Issa to Obama: Either you’re involved in Fast and Furious or your executive privilege claim is unjustified

The letter also shed new light on details of the Issa-Holder meeting last week. During that meeting, Issa told Obama that Holder said he wanted to “buy peace.”

“He indicated a willingness to produce the ‘fair compilation’ of post-February 4th documents,” Issa wrote to the president. “He told me that he would provide the ‘fair compilation’ of documents on three conditions: (1) that I permanently cancel the contempt vote; (2) that I agree the department was in full compliance with the committee’s subpoenas, and; (3) that I accept the ‘fair compilation,’ sight unseen.”
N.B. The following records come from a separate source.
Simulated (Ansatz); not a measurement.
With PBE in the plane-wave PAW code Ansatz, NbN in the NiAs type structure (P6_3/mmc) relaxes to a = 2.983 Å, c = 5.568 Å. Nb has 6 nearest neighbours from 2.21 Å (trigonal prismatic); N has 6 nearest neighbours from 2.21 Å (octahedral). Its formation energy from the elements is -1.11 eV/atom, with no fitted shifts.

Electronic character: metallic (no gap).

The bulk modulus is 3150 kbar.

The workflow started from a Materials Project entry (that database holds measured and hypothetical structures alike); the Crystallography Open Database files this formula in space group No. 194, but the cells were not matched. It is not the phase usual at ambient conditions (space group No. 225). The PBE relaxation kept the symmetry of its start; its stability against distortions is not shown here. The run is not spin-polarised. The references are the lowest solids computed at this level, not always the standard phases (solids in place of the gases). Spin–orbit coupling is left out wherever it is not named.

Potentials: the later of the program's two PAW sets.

Issa said he refused Holder’s offer because he considered his “conditions unacceptable,” and said his “predecessors from both sides of the aisle” would have done the same. “I simply requested that the department produce the ‘fair compilation’ in advance of the contempt vote, with the understanding that I would postpone the vote to allow the committee to review the documents,” Issa wrote before detailing that is something Holder did not do.

Issa added that while Holder has provided about 7,600 pages worth of Fast and Furious documents to his committee, that’s hardly close to the 140,000 pages of documents he’s produced internally within his Department of Justice.

“As you know, the committee voted to recommend that the full House hold Attorney General Holder in contempt of Congress for his continued refusal to produce relevant documents in the investigation of Operation Fast and Furious,” Issa wrote. “Last week’s proceeding would not have occurred had the attorney general actually produced the subpoenaed documents he said he could provide.”

The full U.S. House of Representatives is set to vote on Thursday to hold Holder in contempt of Congress. He would be the first attorney general to be held in contempt in the history of the United States.